The government was Russia’s. So it shouldn’t be derided entirely. But its importance shouldn’t be exaggerated either. After all, Washington and Moscow are not currently in any world historical conflict—at least not one likely to lead to a nuclear standoff. There were several of these during the Cold War. But I conclude in retrospect that they were mostly bluffs. This is even true of the Soviet threats to Israel in 1956, 1967, and 1973. It is probably true about John F. Kennedy’s warnings to Khrushchev and Fidel Castro, as well. In any case, neither Russia nor America have ideologically based (let alone idealistically based) foreign policies that might impel one or the other to pull the trigger.

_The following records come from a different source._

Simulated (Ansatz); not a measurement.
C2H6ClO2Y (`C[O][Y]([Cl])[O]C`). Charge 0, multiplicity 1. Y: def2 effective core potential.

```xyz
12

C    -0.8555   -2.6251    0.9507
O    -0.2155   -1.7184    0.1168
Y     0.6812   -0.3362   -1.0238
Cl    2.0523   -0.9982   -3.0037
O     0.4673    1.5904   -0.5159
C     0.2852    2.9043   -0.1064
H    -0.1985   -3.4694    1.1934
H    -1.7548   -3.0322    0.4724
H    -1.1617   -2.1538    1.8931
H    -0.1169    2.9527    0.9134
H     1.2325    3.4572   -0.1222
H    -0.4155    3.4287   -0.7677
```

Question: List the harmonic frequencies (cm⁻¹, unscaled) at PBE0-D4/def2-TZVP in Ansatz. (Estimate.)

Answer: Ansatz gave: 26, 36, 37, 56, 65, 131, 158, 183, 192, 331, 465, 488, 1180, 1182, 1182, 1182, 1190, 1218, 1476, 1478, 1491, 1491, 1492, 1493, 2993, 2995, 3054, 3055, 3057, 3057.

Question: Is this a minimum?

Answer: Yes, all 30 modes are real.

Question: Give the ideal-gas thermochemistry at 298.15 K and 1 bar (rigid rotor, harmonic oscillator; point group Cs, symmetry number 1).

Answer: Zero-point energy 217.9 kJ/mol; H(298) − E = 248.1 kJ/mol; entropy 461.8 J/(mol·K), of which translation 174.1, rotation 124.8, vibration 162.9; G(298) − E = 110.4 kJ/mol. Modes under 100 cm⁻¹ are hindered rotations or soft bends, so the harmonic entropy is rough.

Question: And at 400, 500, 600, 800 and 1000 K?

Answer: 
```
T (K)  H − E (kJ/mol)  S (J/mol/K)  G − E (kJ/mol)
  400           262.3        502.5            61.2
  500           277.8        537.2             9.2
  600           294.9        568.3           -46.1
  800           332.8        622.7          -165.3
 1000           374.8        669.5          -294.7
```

It’s hard to find an analogy to this much-touted agreement. But one that comes to mind is a group of cruppy people who smoke three packs of cigarettes a day and then bind themselves to reduce their intake to two. Whatever will happen will happen. But, in the small circle of nuclear-armed countries, nothing will happen either way.
This is not the world of the sixties and seventies, when the dottily impassioned swore that, within X years, the world would end in fire and many rational folk believed them. Of course, they also believed in the certainty of the “nuclear winter” proclaimed by Carl Sagan.
What I actually worry about is that the rational nuclear weapons possessors will stop upgrading their own arsenals while signatories to the Nuclear Non-Proliferation Treaty (Iran, Syria, et al) will do what they can to violate it. Pakistan, not an NPT signatory, has been the most criminal violator of its spirit. There is, then, the relatively new phenomenon of cross-state jihad movements, and they are bound to seek nuclear leverage whatever the U.S. and Russia do. This is an undertaking through which Russia will maintain some statistical advantages, and America will have—or so President Obama seems to think—the exemplary glory of surrendering both quantitative and symbolic rankings.
Keith B. Payne argued these points on Thursday in an essay for the Wall Street Journal. Shockingly up-front, they are. But also convincing.
Due to the disastrous outcome of 15 months of American overtures to Tehran, no one has anything to celebrate about nuclear weapons these days. Writing in Contentions today, Jennifer Rubin raises the ugly and altogether believable suggestion that the Obami never were truly committed to a harsh sanctions regime against Iran. In any case, the retreat of their rhetoric to a cool “que sera, sera” policy on Tehran nukes is a betrayal of nearly everyone in the region and beyond.
But don’t underestimate the ingenuity of Washington. Perhaps when the international conference on nuclear weapons opens this month in the capital, the U.S. will put up Israel’s nuclear defense capability in exchange for a pledge from Iran not to bomb anybody.